The 700-odd students who take “Introduction to Experimental Psychology” every semester approach Experimetrix with divisive views: they either love or hate it.
Experimetrix is a database Penn uses that collects social science research experiments and recruits participants from affiliated courses for the projects.
Personally, I enjoyed participating in Experimetrix speech labs and word rating exercises that introduced to me to fields like psycholinguistics and visual studies. A friend of mine learned a fake language for a linguistics study and came back saying that it was “awesome.”
According to Georgia Zellou, a researcher and linguistics professor who uses Experimetrix, the system began with two functions: to recruit willing and varied subjects for researchers and to serve a pedagogical function for students.
As it stands, Experimetrix has only partially succeeded on both fronts.
“We don’t want to force people to participate,” said Zellou. “I have always been told not to run experiments at the end of term because we want people who are free, awake and want to do it … not just [those who are] there for the money or course credit.”
Yet, under the current system, what Zellou seeks to avoid happens anyway.
Experimetrix offers projects across many social science disciplines. However, psychology courses like introductory psychology make up the majority of classes that have a research requirement that can be fulfilled with Experimetrix.
Some students in introductory psychology take the class to further an interest, but others take it only to fulfill the College’s living world requirement.
Many students argue that the experiments are boring and consider the research requirement a hassle to fulfill since there aren’t enough eligible experiments for everyone in the lecture hall. One student commented that she wouldn’t “go through with the drag if it weren’t for the stupid research requirement.”
College senior Geena Ianni, who does research in a cognitive neurology lab, sees that attitude as problematic. “[Experimetrix] is an easy way [for me] to schedule undergraduates. But, they should say, ‘I did this research and got course credit. But, the educational experience I had is really valuable.’”
If students currently involved in Experimetrix don’t represent the desired subject pool, then Experimetrix needs to expand its audience to students outside certain classes.
As I initiated conversations about Experimetrix with everyone from economics majors to Russian minors over the past two weeks, I saw that many non-social science students seem interested in Experimetrix.
To these students, whose fields do not involve similar research requirements, participating in research offered a chance to try something different. Involving these students in the Experimetrix data pool would better represent the eager student sample researchers want, as well as relieve the students who dislike the burden of research participation.
“I didn’t even know about [Experimetrix],” said a College junior majoring in anthropology. “I would so participate on those free days when I had the chance.”

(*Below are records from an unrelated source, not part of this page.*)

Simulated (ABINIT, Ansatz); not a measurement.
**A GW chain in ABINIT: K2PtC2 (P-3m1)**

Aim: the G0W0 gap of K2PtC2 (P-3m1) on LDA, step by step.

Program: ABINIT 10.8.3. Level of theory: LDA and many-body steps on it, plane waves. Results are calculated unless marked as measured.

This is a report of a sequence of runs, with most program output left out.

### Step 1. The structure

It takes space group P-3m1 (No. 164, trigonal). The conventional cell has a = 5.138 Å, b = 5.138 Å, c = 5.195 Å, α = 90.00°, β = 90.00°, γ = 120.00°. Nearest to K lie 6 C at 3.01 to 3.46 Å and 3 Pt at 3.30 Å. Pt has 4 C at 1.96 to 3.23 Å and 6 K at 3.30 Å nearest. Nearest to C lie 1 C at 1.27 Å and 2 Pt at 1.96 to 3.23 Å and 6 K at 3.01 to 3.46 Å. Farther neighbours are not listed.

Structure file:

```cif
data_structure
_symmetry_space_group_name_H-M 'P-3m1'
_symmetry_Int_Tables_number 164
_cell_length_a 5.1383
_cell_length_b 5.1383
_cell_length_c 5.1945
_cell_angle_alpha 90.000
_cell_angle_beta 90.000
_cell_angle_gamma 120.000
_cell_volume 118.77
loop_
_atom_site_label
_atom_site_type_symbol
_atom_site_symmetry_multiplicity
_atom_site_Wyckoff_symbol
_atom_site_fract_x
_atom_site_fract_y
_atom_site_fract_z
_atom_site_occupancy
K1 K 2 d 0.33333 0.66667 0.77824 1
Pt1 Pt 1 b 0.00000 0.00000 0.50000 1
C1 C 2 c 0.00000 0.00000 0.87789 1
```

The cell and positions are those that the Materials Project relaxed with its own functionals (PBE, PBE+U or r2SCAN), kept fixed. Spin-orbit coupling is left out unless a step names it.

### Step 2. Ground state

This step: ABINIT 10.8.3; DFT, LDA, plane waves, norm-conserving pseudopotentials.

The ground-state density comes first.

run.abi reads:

So, why isn’t Experimetrix currently open to everyone?
It’s an issue of compensation.
An institutional review board that governs human participation in research mandates that participants be compensated for their time. Experimetrix compensates via research credit and can therefore only be open to students enrolled in affiliated classes.
For the outsiders, the solution is a website called Experiments@Penn that offers monetary compensation for experiment participation. But this system is an inconvenient alternative because it encompasses fewer studies and caters to specialized audiences — some of the studies go on for as long as three hours. It doesn’t seem optimal for undergraduates who might not have three consecutive hours to spare.
Experimetrix should follow Wharton Behavioral Labs’ method and monetarily compensate participants — most projects are under an hour, so the cost would be relatively low. Since the required compensation only needs to match the time spent in the study, the researchers could even compensate participants of 15 to 30 minute experiments with free food.
Combining improved compensation efforts with better publicity and looser affiliations with the introductory psychology course at Penn, Experimetrix could fully achieve its goals: to provide researchers with a truly varied sample of students who actually want to participate while giving all students a chance to get involved with departments outside their majors.